Two ultrafast beams with 29.8 fs pulses are coherently combined
Coherent combination of beams from separate lasers can potentially achieve higher beam powers than any other technical approach.
Coherent combination of beams from separate lasers is an important and ongoing topic, as it can potentially achieve higher beam powers than any other technical approach. What may be surprising to some is that coherent combination of ultrafast laser beams is being pursued as well. Particularly interesting is a parallel configuration for ultrafast beam combining. In this case, an example system consists of an ultrafast oscillator whose beam is split into multiple beams, with each beam then sent through an ultrafast amplifier. The hard part comes last, when multiple ultrafast pulses must be precisely aligned in relative phase so that they can be combined into one very high energy pulse.

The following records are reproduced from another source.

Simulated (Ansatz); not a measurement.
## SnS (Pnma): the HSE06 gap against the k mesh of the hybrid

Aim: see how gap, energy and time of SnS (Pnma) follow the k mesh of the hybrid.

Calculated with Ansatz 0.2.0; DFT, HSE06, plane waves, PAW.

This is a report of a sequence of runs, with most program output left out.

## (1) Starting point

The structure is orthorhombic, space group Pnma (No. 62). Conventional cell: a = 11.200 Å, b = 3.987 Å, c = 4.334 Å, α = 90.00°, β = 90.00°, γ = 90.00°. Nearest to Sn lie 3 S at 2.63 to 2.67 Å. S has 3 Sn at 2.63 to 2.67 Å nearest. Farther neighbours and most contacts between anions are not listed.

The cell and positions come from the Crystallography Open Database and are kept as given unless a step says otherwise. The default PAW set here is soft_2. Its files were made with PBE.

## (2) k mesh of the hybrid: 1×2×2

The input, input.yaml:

Researchers at the China Academy of Engineering Physics and the Science and Technology on Plasma Physics Laboratory (both in Mianyang), Shanghai Jiao Tong University (Shanghai), and Xi'an Jiaotong University (Xi'an) have developed and experimentally demonstrated a method for coherently combining ultrafast laser pulses. The method, which in its prototype form combines two pulses, relies on controlling phase (relative synchronization error), piston, and tilt of the two pulses at two locations: first, at a point where the two pulses are overlaid noncollinearly (at an angle with respect to each other) and second in the far field. In the first region, a noncollinear cross-correlation allows the temporal characteristics of the pulses to be mapped to a spatial distribution of the cross-correlation signal, making the synchronization error clear. The researchers built a two-beam setup in which pulses seeded by a mode-locked oscillator were amplified to a 1 mJ pulse energy with a 29.8 fs duration and a 1 kHz repetition rate. The two beams were combined coherently with an efficiency of 99%. Reference: J. Mu et al., Opt. Lett. (Dec. 3, 2015); http://dx.doi.org/10.1364/ol.41.000234.